Katie's Craft Corner: Homemade dress

I’ll admit it — I love shopping for new things to wear.

Clothes, shoes, bags, jewelry, you name it, and I love to siftthrough sales racks to find them. One problem with this is that I don’t have a lot of excess money to spend on these shopping sprees, and often a choice has to be made — the dress or the shoes? Luckily, the choice can be made easier by the fact that I know I can sew a comparable dress for less than the sticker price at Target.

I decided to make a dress to wear for my cousin’s confirmation this weekend. I wanted something cool and springy, and I had the perfect pattern: a short sleeved fit-and-flare dress with a cute notched neckline from Simplicity’s Project Runway collection. For fabric, I used a cream-colored designer quilting cotton with a teal pattern.(Is it a feather? Fern? Leaf? I’m not sure, but it is pretty.)

Total spent? Only $12 so far.

First thing before I make a dress out of a pattern I’ve never used before, is make a muslin, or a test garment out of cheap fabric (I already had some on hand). I usually only make a muslin for the bodice, since skirts really don’t need precise fitting. This helps to find flaws in the pattern and show what alterations must be made; I saw that I needed to take in a few seams and lengthen the waist.

Next, I cut the fabric. Typically, if something goes wrong for me, this is where, and the notched-neck dress was no exception. I forgot I wanted to lengthen the waist, and almost ran out of fabric for the skirt. Thankfully, the skirt was gathered, so less fabric would only mean it’s a little less full.

Now, I gathered the skirt pieces by running a loose whipstitch by hand through the tops of the skirt pieces and pulled the thread gently to pucker the fabric. I pinned the bodice pieces to the skirt pieces and began sewing. Always read the instructions that come with the pattern to see what order to sew them together: some require sewing shoulders first; some skirts to bodice first, some bodice to other bodice pieces first.

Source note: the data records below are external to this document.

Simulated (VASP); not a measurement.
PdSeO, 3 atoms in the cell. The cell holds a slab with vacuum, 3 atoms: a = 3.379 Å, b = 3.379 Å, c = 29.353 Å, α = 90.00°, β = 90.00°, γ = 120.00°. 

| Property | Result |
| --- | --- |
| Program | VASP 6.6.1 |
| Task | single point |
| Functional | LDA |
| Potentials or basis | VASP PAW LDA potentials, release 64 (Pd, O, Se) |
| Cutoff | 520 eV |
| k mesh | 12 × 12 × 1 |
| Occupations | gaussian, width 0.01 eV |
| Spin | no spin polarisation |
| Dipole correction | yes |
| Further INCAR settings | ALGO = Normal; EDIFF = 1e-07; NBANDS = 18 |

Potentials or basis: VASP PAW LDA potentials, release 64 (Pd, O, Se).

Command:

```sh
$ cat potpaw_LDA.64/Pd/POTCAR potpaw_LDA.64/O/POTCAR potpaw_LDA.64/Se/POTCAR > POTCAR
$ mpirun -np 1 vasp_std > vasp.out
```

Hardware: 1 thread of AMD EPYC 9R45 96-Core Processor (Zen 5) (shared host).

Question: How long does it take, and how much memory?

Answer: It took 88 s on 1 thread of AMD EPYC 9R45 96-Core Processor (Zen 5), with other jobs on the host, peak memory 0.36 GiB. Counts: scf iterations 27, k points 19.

The actual sewing went off without a hitch, and I got to use my new favorite trick for sewing the hem: stay stitching, where you sew a straight line around the hem about an inch above the edge and then fold the fabric over and stitch in place. The straight line causes the fabric below it to pucker ever so slightly, just enough to ease in a hem with a nice swingy finish.

How did it turn out? With the price of the pattern and zipper included, the dress cost me about $15, less than the $40 that is typical of similar styles out in stores. I wore it with a teal faux snakeskin belt on clearance at Target for $3.89 and pale beige heels from Payless. In this purchasing battle of dress vs. shoes, because of some simple sewing tricks, I was able to confidently choose shoes.